Last, America is just as vulnerable as India when it comes to malware, vulnerabilities of control systems, and an insecure supply chain for our critical infrastructures – especially the electric grid.

Supply chain cyber-attacks and those meant to affect control systems are not often used for espionage, but rather as a weapon to disable or destroy critical infrastructures according to cybersecurity expert Joe Weiss.

Weiss warns that it is not just a  grid issue, because “China has supplied pumps, valves, motors, relays, and other equipment world-wide.”

Mike Rogers – former chairman of the House Intelligence Committee – who recently wrote:

“If a full on ‘turn the lights off’ cyber war were to happen today, we would lose. Think about that. We would lose a cyber war. With a few clicks of the mouse, and in just a few seconds, hackers in Beijing or Moscow could turn off our electricity…’

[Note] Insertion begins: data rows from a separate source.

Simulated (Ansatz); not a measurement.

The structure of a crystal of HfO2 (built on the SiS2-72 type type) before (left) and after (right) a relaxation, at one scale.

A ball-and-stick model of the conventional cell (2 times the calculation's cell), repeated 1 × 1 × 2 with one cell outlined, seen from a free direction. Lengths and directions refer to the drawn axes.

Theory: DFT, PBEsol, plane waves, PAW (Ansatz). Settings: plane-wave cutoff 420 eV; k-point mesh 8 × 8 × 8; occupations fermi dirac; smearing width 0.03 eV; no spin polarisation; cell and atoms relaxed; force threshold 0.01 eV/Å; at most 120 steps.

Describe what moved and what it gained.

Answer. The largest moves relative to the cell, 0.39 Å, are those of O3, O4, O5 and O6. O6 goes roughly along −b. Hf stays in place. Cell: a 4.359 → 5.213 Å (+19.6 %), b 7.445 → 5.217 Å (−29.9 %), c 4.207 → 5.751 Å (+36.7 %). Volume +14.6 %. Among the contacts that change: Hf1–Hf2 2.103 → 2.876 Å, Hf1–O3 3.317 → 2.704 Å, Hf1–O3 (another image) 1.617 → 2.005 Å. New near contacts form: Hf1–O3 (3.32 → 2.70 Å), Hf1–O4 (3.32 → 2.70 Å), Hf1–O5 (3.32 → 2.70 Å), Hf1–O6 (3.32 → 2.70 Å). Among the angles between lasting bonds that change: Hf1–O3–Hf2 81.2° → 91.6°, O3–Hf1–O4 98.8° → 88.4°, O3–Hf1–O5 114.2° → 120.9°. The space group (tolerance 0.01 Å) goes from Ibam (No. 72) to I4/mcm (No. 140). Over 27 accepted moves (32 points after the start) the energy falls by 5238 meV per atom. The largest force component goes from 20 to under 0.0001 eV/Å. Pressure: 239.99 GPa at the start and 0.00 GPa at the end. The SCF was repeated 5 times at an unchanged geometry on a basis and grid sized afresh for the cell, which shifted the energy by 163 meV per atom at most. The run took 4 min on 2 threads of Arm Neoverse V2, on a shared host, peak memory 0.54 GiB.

Rogers’ warning of our electric grid being a prime target echoes that of the Congressional Electromagnetic Pulse (EMP) Commission, which wrote in 2017:

“Combined-arms cyber warfare, as described in the military doctrines of Russia, China, North Korea, and Iran, may use combinations of cyber-, sabotage-, and ultimately nuclear EMP attack to impair the United States quickly and decisively by blacking-out large portions of its electric grid and other critical infrastructures…”

Presently, America’s electric grid is far too vulnerable to cyber, sabotage, and nuclear EMP attack –underscoring the need for federal, state, and local policies directed at rapidly securing the grid against all hazards.